Tough Choices for Civilians Caught up in Yemen ConflictAs the conflict in Yemen intensifies, many people caught up in the ensuing violence are forced to contemplate difficult decisions of what to do and where to flee in search of refuge. A group of 511 new arrivals from Yemen were received at the Bossaso port in Puntland on 16th April 2015. The Danish Refugee Council (DRC) has been present since the arrival of the first batch of Somali returnees and Yemenis at a temporary-designated reception centre in Bossaso.
Ahmed Alomki is a 21 year-old Yemeni youth who recently arrived in Bossaso with his elder brother and sister-in-law. He was working as an English teacher at a private school in Aden but had to flee when the conflict became too intense in his neighborhood.
“When the fighting began, many of our neighbors urged us to join and defend our neighborhood. We were even supplied with guns and ammunitions but my brother and I refused. It was difficult saying no but I don’t believe in war. I just don’t want to die for nothing,” says Ahmed.
Before the conflict started, Ahmed had just come back to Aden from Jordan where he had escaped to in 2011 at the onset of the Arab spring and the revolution in Yemen. He had high hopes when he returned to Aden, as he was soon to begin his wedding preparations - but the eruption of conflict has put his plans on hold.
“Wallahi, I feel broken by the conflict. I have had to leave behind my fiancée and it kills me that I could not do anything to help her. But I know she is safe with her parents back in the north,” added Ahmed.
Many Yemeni’s just like Ahmed and other civilians caught up in the conflict are being forced to make difficult decisions under the current circumstances.
Safio Mohamed is 35 years and is originally from Mogadishu where she fled after clan conflicts erupted in her village. She has lived in Aden for the last 19 years as a UNHCR recognized refugee and was working as a housemaid. She also had to flee with her two children when the conflict intensified in Aden.
“The situation became very bad. We feared for our lives because of the bombing every day and there was no water, electricity and food was beginning to be scarce,” says Safio.
Safio together with other Somali and Yemeni families managed to flee from Aden in hired cars but they had to pay 25,000 Yemeni riyal (USD 116) for the ride to Mukalla where they were to board a boat that was heading to Bossaso.

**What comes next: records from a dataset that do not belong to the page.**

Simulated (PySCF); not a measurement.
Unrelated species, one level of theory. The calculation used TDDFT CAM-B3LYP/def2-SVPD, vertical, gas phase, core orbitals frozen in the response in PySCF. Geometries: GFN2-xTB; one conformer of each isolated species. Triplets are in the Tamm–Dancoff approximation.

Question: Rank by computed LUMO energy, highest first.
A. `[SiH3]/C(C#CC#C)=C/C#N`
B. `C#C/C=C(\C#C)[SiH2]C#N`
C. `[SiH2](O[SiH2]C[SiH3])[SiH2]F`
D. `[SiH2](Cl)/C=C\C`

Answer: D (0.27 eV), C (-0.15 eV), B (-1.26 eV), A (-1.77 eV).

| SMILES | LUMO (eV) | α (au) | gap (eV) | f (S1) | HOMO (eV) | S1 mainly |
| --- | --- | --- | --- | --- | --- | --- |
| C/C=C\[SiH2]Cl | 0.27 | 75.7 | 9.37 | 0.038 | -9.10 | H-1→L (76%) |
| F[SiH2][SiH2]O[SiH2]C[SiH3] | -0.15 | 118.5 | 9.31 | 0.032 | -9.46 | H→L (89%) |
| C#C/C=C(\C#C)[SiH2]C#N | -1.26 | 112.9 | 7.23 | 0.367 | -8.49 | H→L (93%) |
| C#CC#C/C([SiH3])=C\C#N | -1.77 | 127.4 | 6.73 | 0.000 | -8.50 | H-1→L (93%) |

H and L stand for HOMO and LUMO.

“We were in a convoy of three cars but the other two cars were unfortunately bombed as we escaped. It was terrible,” says Safio.
She and her children were able to get onto a boat leaving for Bossaso and were assisted by other Yemeni and Somali families to pay for the boat fare since she had spent all her remaining money to pay for the car that transported her to Mukalla.
“I was overjoyed to reach here [in Bossaso]. We were well received and were given clean water and biscuits. I felt a very big change from the situation we left behind. I don’t think I want to ever go back to Yemen after what we went through,” says Safio. Her plan now is to go back to Mogadishu as that is where her relatives are.
These sentiments are echoed by Ahmed who says, “I feel safe here. At least I don’t have to worry about stray bullets or bombings.” His immediate plan is to get to Hargeisa where he has some relatives and friends.
DRC is part of the humanitarian agencies offering assistance to the new arrivals at the reception centre in Bossaso. DRC has been providing water and biscuits to the new arrivals upon their arrival at the Bossaso port as well as with meals (breakfast, lunch and supper) throughout their stay at the reception centre.